Family Support Information

S.A.C. Services

Mrs. Stephanie Scanlon, Student Assistance Coordinator (SAC), offers support to both Middle School and High School students concerning a wide variety of issues such as relationships, depression, family matters, difficulty with peers, etc. Her primary focus is to help students learn healthy ways to cope with problems so that they won't resort to unhealthy means such as drug and alcohol use. It is with this in mind that Mrs. Scanlon teaches life sills such as effective communication, anger management, decision making and peer pressure resistance skills. All discussions are kept confidential with exceptions concerning the student's or others' safety. She makes suggestions and referrals to out-of-school counselors and programs for more serious issues.
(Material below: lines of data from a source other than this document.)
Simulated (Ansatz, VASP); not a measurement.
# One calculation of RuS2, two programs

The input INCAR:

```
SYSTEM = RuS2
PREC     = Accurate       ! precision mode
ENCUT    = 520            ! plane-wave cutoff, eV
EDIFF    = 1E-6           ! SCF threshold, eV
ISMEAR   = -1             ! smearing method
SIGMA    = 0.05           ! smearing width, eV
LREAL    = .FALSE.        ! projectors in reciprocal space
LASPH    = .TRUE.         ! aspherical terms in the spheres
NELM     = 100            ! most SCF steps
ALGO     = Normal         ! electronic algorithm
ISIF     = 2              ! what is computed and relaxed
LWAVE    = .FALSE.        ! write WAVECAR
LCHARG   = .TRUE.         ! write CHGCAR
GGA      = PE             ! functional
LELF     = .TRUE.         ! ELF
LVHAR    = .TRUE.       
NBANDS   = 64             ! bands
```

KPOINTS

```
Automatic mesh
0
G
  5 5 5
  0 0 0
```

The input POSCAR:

Mrs. Scanlon meets with students individually and, if enough students are experiencing similar issues, in small groups. Groups are formed to address topics such as:

  • Anger management
  • Children of divorce
  • Grief and loss
  • Substance abuse in the family
  • Drug and alcohol education

Mrs. Scanlon also visits classrooms with substance awareness and prevention presentations and organizes coffee houses on occasional Saturday nights throughout the year in order to provide alcohol-free alternative activities to teenagers.

Mrs. Scanlon is in the Middle School on Mondays and Wednesdays (461-8822, ext. 4017; voice mail 4553), the High School on Tuesdays and Thursdays (461-6100, ext. 3009) and both schools every other Friday. She welcomes your questions and suggestions! 



"Parents are the frontline defense in keeping their children from using alcohol and other drugs by advocating a zero tolerance policy. Remember, teenagers are rebellious by nature -- if you condone a risky behavior, they will take it a step further." 

Mrs. Scanlon


"Research overwhelmingly affirms that parents who calmly, lovingly and firmly oppose adolescent drug (and alcohol) use tend to have safer teens.  (This approach) does limit teen use, even if it doesn't stop it entirely. Parents who shrug off or support their kids' use tend to have teens who develop serious problems."